How to write a (tiny) Compiler in a weekend.

Gigahertz league processors, fast 128Mb memories and hard discs storing tens of Gigabytes have made a joke of what used to be heated optimisation and memory management issues. But there may still be some reason to take a last nostalgic look at what would have been an interesting project some time ago. For example, an old, inexpensive installation (which did not warrant a powerful processor) may need a single fast routine. A programmer may not be proficient in machine code in order to provide it.

Writing a 3 kilobyte compiler is bound to attract the wrath of fanatics in the structured programming community, and is unlikely to appeal to anybody (very reasonably) expecting every possible facility. Here is a link of less controversial recent sections. Take the link, too, if you have the widespread demand to be provided with several ways of getting at the same result. By now, you are probably well aware that this site is fervently minimalist!

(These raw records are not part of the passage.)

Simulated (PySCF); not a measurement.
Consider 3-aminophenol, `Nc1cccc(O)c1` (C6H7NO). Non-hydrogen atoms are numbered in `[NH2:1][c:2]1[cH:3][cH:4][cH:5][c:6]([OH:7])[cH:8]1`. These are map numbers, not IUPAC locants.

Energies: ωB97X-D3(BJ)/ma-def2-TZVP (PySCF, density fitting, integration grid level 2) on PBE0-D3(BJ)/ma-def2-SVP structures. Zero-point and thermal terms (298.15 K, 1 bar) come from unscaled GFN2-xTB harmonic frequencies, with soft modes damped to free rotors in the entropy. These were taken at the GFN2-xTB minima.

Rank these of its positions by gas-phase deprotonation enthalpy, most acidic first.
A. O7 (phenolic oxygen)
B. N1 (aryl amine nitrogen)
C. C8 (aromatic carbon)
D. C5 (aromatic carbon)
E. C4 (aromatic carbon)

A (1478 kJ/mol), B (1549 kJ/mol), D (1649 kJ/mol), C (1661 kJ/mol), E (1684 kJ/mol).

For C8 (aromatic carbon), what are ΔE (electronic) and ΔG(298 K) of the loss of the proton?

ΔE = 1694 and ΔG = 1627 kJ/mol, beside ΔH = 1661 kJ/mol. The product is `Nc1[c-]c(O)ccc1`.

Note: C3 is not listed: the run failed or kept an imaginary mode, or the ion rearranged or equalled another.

Now that you have been warned, here are the main compiler shortcuts:

The only variable type supported is two- byte integers: Boolean variables have a value of zero if false, and non- zero otherwise. Strings and arrays are implemented by the programmer directly accessing memory.
The expression analyser is a major thorn in the side of anybody contemplating a mini- compiler write- up. It involves two mutually recursive procedures to parse terms and factors and eventually provide an inverse Polish form. An interesting programming exercise, but a tall order, too, for a 3 kilobyte compiler. One solution is to omit it! The simple expressions allowed will be detailed shortly.
Calls to any assembly routines available can be made. See below for the type of routines you would want to have. Procedures are allowed, too, but no local variables, or parameters- the latter have to be supplied explicitly by the programmer. Recursion is allowed, but not very useful, since only global variables are implemented. Doing otherwise would complicate stack handling and variable access too much for the purposes of this project. Besides, recursion, although sometimes most convenient, is not entirely indispensable.
An If .. Condition .. Then .. Block .. Else .. Block .. EndIf construct is supported. A block consists of one or more commands separated by a suitable delimiter.
The While .. Condition .. Block .. Whilend loop can provide all kinds of iterations, at least if the (possible) counter variable is handled explicitly. Forward references require a two- pass compilation.
Additional commands can be implemented according to their frequency of use.
Error reporting is very basic- the program to be compiled can be debugged on the resident interpreter (whose limited speed can occasionally be a problem.)

Compared to high- level languages (and processors!) offering 500+ commands, this looks terribly limited. However, the mini compiler is not intended to provide stand- alone programs, only a fast routine to an otherwise undemanding program, in terms of speed. It should be contrasted to having to write a section in machine code! Interfacing between the main program and fast routine is by the primitive method of directly accessing common memory.

Here are typical applications:

Fast copying a block of memory.
Fast searching for a string in memory.
Fast Sort.
Interfacing- Detecting a pulse of very short width.
Capturing, storing and processing a large number of fast samples.
Image processing, screen animation and simple computer games.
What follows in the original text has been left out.